Localization Made Awesome

I have had the opportunity to work for a number of different software companies each of which has localized their product into different languages. These opportunities have led to me experience a number of different processes around localization, and a great deal of pain surrounding the whole issue. Localization sucks. However, I don’t believe that it has to suck, and I think there are processes that if put in place can make this a relatively painless process.

I believe the biggest problem area that I have seen in localization is the interweaving of responsibilities. Let me describe the process from one company I have worked for. The developers create their resources in an english-only version, and the sources for these resources are checked into the source control. Then at some predetermined point, a developer packages up all the resource source files and sends them off to the localization team. They have some database which strings are loaded into, translated (often by an third party), and then new source files are generated for the various languages. The source files are then sent back to the developers who have to check them in and test them to make sure that they compile. Net result: days of turnaround time for even trivial localization changes, and hours of wasted time.

The root issue here is that you have developers who are involved in localization, which is not their primary responsibility, and localizers who are involved in development (by producing source files that have to be compiled). I think that we can resolve these issues and streamline the process by simply separating the functions more distinctly.

First, we need to have a method whereby localization can take place during the build process without any intervention. My first thoughts here are that we could create a program that is part of the build system that localizes an english source file into another language source file. The data that this program would consume is a translation database that would be checked into the source control system. The localization team is responsible simply for checking in a new copy of the database when they have updates. This system is a good improvement on the original, but it still leaves the problem that the files have to be compiled after the localization process changes them. One wrong string (with a misplaced quote character, etc.) and the build fails.

A better way to solve this problem is that the build system builds the initial binaries. Then the localization program is pointed at the binary file containing english resources. It edits this binary file and produces a copy of it with updated resources. In this way, we have isolated the localization process from the development process as much as possible.

The program that is responsible for performing the localization of binaries should also produce as part of its output a file that shows what resources are new or updated. This resources need further localization work. There needs now to be a tool that the localizers use to edit the localization database. It should be able to consume this build output product to import the new strings into their database. In this way the localizers never have to deal directly with the product. They only deal with the inputs to a tool that they own, and the outputs from a tool that they own.

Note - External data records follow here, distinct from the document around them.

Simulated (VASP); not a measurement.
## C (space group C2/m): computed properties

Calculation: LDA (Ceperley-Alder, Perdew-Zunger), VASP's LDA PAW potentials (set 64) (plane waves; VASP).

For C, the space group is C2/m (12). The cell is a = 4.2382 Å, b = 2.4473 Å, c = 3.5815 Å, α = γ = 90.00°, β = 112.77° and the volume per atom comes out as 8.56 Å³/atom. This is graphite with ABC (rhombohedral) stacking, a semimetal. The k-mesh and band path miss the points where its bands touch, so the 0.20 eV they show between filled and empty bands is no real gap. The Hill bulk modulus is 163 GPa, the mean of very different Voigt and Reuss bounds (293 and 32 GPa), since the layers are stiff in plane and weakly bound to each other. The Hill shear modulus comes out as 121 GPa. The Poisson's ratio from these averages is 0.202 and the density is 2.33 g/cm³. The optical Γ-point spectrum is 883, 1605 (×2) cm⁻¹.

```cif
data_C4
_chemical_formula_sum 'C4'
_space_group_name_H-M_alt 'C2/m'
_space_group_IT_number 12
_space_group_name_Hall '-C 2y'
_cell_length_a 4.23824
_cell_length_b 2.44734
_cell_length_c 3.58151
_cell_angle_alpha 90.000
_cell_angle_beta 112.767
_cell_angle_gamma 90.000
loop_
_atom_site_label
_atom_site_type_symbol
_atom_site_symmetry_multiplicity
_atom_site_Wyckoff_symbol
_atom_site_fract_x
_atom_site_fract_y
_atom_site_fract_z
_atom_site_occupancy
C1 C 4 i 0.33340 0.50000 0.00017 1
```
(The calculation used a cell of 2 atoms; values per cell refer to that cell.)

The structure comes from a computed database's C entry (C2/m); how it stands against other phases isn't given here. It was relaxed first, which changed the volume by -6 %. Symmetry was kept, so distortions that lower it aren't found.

Another side improvement to the general localization process is how to do a large degree of localization before any translation takes place. This process is what I have heard referred to as “pseudo-localization”. The localizing tool should be capable of producing a “pseudo-localized” binary, that does not have ANY real strings. Rather, it should take all existing string resources, generate enough gibberish to pad the value and make it long enough to simulate a translated string. (Usually strings grow by something like 30% or so when translated to certain languages.) The product can then be installed and tested with these pseudo-localized strings to find spacing issues, etc. long before any translation work is done.